If the interrogatories and cross-interrogatories are submitted to the court, objections on any ground known at the time may be made and passed upon at that time. But see 131a as to objections at the trial. A wider latitude than usual should be allowed as to leading questions.

c. Sending out interrogatories. All interrogatories are entered upon the prescribed form as indicated by the notes and instructions thereon. According to circumstances, and having regard to economy, promptness, and the proper taking of the deposition, the trial judge advocate may send the interrogatories to the commanding officer of the military station nearest the witness; to a responsible person, preferably one competent to administer oaths; to the commander of an Army, department, or other comparable command; to the witness himself; or to The Adjutant General. According to circumstances the interrogatories will be accompanied by such of the following as are advisable or necessary: a proper explanatory letter, an addressed return penalty envelope, subpoenas in duplicate, voucher for fees and mileage.

The return penalty envelope should be addressed to the trial judge advocate of the court and not to the officer by name. The subpoenas will, and the voucher will not, be signed; but both subpoenas and voucher will be completed to the extent permitted by the known facts, and the latter will be accompanied by the required number of copies of the orders appointing the court.

d. Action by officer receiving interrogatories. When interrogatories are received by a military officer, he will take appropriate action with a view to the prompt and economical taking of the

deposition by a competent person, the sending of the deposition to the trial judge advocate (addressed by office, not by name), and the payment of the necessary fees. Subject to limitations on his authority, he may, for example, send a suitable person to the residence of the witness; or arrange by mail or otherwise for the taking of the depositions; or, in the case of a civilian witness, subpoena him or arrange for his attendance without subpoena.
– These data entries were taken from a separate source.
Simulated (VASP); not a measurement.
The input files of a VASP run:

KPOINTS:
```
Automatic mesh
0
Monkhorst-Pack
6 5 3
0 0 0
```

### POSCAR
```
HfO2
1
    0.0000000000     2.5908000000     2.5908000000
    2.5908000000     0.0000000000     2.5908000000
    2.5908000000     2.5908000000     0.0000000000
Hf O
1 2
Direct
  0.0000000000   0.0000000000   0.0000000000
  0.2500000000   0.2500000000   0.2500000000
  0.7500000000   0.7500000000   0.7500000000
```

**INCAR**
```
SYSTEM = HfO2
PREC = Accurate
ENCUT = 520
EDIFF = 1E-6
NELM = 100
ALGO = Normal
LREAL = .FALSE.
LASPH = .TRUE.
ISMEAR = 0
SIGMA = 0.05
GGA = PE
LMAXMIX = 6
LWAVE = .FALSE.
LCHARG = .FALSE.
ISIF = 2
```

In the event that the deposition can not be taken promptly upon receipt of the interrogatories, the officer receiving the interrogatories will take immediate steps to advise the officer who requested the deposition of the delay and of the approximate date that the deposition will be taken. In all cases the taking of the deposition will be expedited.

e. Suggestions for person taking deposition. Before a witness gives his answers to the interrogatories they should be read and, if necessary, explained to him, or he should be permitted to read them over in order that his answers may be clear, full, and to the point. The person taking the deposition should not advise the witness how he should answer, but he should endeavor to see that the witness understands the questions and what is desired to be brought out by them and that his answers are clear, full, and to the point.

The person taking the deposition shall administer the oath to the witness, and interpreter, if any (see 47 and A. W. 19), and in the presence of the witness shall record or cause to be recorded the testimony of the witness. Objections made at the time of the examination shall be noted upon the deposition. Evidence objected to shall be taken and recorded subject to the objections.

When the testimony is fully transcribed the deposition will ordinarily be submitted to the witness for examination or read to him. Any changes in form or substance which the witness desires to make shall be entered by the person taking the deposition. The deposition will then be signed by the witness, unless the witness is ill or cannot be found or refuses to sign. If the deposition is not signed by the witness, the person taking the deposition will state the reason for the omission of the signature over his own signature. The certiflcate of the person taking the deposition will then be executed. See Appendix 14.

If a military officer takes a deposition, he will ordinarily complete and certify the voucher. When a deposition is taken by a civil officer, he should, if so requested, obtain and furnish with the return of the deposition the data necessary for the completion of the witness voucher.

f. Action on receipt of deposition. Upon receipt of the deposition the trial judge advocate will advise the accused or his counsel of that fact and will give them an opportunity to examine the deposition before the trial.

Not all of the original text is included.